The example defines several types for the individual messages that the client exchanges with the chat server:

export type ChatRequest =
  | {
      type: 'username';
      id: number;
      name: string;
    }
  | {
      type: 'message';
      id: number;
      text: string;
    };

export type ChatResponse =
  | {
      type: 'id';
      id: number;
    }
  | {
      type: 'username';
      id: number;
      name: string;
    }
  | {
      type: 'message';
      id: number;
      name: string;
      text: string;
    };

The protocol between the client and server is as follows:

1. The client establishes a web socket connection.
2. The server responds with a ChatResponse of type id, via which the client receives a unique session id.
3. The client sends a ChatRequest of type username to inform the user's name.
4. The server confirms this username with a ChatResponse of type username. If the desired username is already taken, the client receives a corrected username via this message, which the server creates by appending a number to the preferred one.
5. The client sends ChatRequests with its messages (type message). The server distributes this message to all clients as a ChatResponse of type message.

Representation of the Chat

The connection to the chat is represented by the example with the type ChatConnection:

export type SendFn = (message: string) => void;

export type ChatConnection = {
  resource: ResourceRef<ChatResponse[] | undefined>;
  connected: () => boolean;
  acceptedUserName: () => string;
  send: SendFn;
};

The heart of the ChatConnection is a Resource that represents all messages received so far in the form of an array. It also provides further status information as signals. This includes the connection status (connected) and the username (acceptedUserName) corrected by the server if necessary.

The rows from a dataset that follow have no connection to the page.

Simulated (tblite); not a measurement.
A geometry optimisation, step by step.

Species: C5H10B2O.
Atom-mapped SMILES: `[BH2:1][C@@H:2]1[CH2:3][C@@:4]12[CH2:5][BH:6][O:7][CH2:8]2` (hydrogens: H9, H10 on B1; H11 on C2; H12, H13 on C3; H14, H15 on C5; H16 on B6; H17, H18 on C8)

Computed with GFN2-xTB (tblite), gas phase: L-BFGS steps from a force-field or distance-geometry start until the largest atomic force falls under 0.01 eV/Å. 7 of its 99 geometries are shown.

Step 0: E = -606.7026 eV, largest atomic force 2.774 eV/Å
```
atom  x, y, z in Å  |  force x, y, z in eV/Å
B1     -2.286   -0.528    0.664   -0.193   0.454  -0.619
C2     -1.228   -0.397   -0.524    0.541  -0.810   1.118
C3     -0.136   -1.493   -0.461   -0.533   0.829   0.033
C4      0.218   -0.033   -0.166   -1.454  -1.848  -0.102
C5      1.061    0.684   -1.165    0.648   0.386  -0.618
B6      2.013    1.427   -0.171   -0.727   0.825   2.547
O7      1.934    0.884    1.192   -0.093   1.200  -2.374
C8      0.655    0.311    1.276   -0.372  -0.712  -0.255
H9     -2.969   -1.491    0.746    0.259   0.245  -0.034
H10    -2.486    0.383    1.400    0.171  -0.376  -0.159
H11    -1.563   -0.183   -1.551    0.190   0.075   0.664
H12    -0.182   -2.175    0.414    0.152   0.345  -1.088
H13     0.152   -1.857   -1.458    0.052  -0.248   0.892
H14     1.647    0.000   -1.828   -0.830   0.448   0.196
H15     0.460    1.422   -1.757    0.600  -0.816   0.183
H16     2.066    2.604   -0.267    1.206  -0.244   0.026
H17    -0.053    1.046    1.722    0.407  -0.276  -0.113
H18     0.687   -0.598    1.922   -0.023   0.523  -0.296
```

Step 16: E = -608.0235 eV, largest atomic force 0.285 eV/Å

The send method allows the chat to send messages to the server. The implementation maps the passed string to a ChatRequest of type message.

Factory for the Chat

The factory for the chat is structured similarly to the one for the timer discussed previously. However, it initially prepares a few additional variables:

export function chatConnection(
  websocketUrl: string,
  userName: () => string
): ChatConnection {

  let connection: WebSocket;

  const connected = signal(false);
  const id = signal(0);
  const acceptedUserName = signal('');

  const request = computed(() => ({
    userName: userName(),
  }));

  const chatResource = resource({
    request,
    stream: async (params) => {
      // init web socket connection
      // handle and collect messages
      […]
    },
  });

  const send: SendFn = (message: string) => {
    const request: ChatRequest = {
      type: 'message',
      id: id(),
      text: message,
    };
    connection.send(JSON.stringify(request));
  };

  return {
    connected,
    resource: chatResource,
    acceptedUserName,
    send,
  };
}

These variables include the connection, which reflects the web socket connection established by the Streaming Loader, the previously mentioned connected and accpetedUserName Signals, and an id Signal representing the current user session. In the end, the factory returns a few of these Signals, the created Streaming Resource, and the send method as a ChatConnection. It does not publish the id Signal, as this is an implementation detail.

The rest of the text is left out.